Children in Anchorage, Alaska, re-enact the crossing of the Red Sea following the Exodus from Egypt. (Photo: Lisa J. Seifert)

Prepping for Passover From Anchorage to Zanzibar

by Karen Schwartz – Chabad.org

With Passover less than a week away, Rabbi Yossi Grossbaum was on the road Tuesday evening, delivering shmurah matzah to people in his community. Grossbaum, who with his wife, Goldie, co-directs the Chabad Jewish Community Center serving Folsom, El Dorado Hills and the surrounding region in California, will spend some 50 hours getting the round, handmade matzah to area residents before the holiday begins this Friday night, March 30.

The Chabad center’s preparation for the eight-day festival (seven days in Israel), which commemorates the emancipation of the Israelites from slavery in ancient Egypt, started even before Purim. They placed orders for shmurah matzah, which the Rebbe—Rabbi Menachem M. Schneerson, of righteous memory—had long encouraged. The round, handmade matzah, which was watched to make sure the flour used to make it did not come into any contact with water or moisture, also serves as a way to raise awareness about the upcoming holiday, says Grossbaum.

He and a group of volunteers will deliver some 100 to 150 boxes of the matzah for people to use at their Seders as they join Jews near and far in drinking four cups of wine, eating matzah and bitter herbs, and retelling the story of the Exodus on Friday and Saturday nights (Friday night in Israel). The Grossbaums, like Chabad-Lubavitch emissaries around the globe, will be welcoming guests to community Seders, theirs in Folsom and also in Placerville, some 25 miles away.

Thousands of such Seders will be taking place in hundreds of cities around the globe. In the U.S. Virgin Islands, emissaries Rabbi Asher and Henya Federman of Chabad-Lubavitch of the U.S. Virgin Islands will host some 100 Jewish local residents, as well as private and government contractors, on the island for the relief and rebuilding effort following hurricanes that raged through the islands in September, for the first night’s Seder. Meanwhile, Rabbi Yosef and Chani Konikov of Chabad-Lubavitch of South Orlando are getting ready to run Seders simultaneously in Hebrew and English for hundreds of visitors who head to the central Florida city for its warm weather and theme parks over the Passover holiday.
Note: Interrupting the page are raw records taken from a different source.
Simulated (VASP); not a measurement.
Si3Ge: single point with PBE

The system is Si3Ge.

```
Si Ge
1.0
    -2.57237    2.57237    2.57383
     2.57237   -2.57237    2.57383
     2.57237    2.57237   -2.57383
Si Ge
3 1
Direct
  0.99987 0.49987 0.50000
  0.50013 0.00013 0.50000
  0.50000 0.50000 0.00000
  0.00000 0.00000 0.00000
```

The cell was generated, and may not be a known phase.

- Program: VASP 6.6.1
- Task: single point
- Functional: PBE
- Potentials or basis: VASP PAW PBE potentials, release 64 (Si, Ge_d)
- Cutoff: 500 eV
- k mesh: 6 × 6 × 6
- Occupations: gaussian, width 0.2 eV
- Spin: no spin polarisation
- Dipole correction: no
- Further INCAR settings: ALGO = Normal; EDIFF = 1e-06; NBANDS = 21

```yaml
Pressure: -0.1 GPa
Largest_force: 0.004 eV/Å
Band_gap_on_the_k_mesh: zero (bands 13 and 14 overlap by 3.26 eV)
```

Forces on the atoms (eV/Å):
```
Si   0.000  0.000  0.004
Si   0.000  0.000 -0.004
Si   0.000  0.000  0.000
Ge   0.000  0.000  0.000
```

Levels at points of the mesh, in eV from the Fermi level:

In rural Australia, Chabad of Rural and Regional Australia, will bring rabbinical couples and students to hold Seders in 11 locations, for nearly 1,000 Jews in remote cities. Chabad of Central Africa will be hosting seders in 20 locations from Zambia to Zanzibar. And in Russia, Chabad-Lubavitch will hold nearly 400 Seders in more than 200 communities. Meanwhile, some 4,500 attendees are expected to converge for Seders in Bangkok, Thailand, and another 2,000 in other locations around the country. Additionally, in Kathmandu, Nepal, Rabbi Chezki and Chani Lifshitz are preparing for what’s considered the largest Seder in the world, which draws close to 2,000 travelers, many Israeli backpackers, in Kathmandu each year.

Preparing for the Holiday

All over the world, Chabad emissaries will be helping people this holiday season with the many pre-Passover activities, including distributing millions of shmurah matzahs and holiday guides in 17 different languages, cleaning for Passover, selling and burning chametz and other preparations for the eight-day holiday. More than a million people around the world will sell their chametz via their local Chabad-Lubavitch rabbi, either in person or via mail.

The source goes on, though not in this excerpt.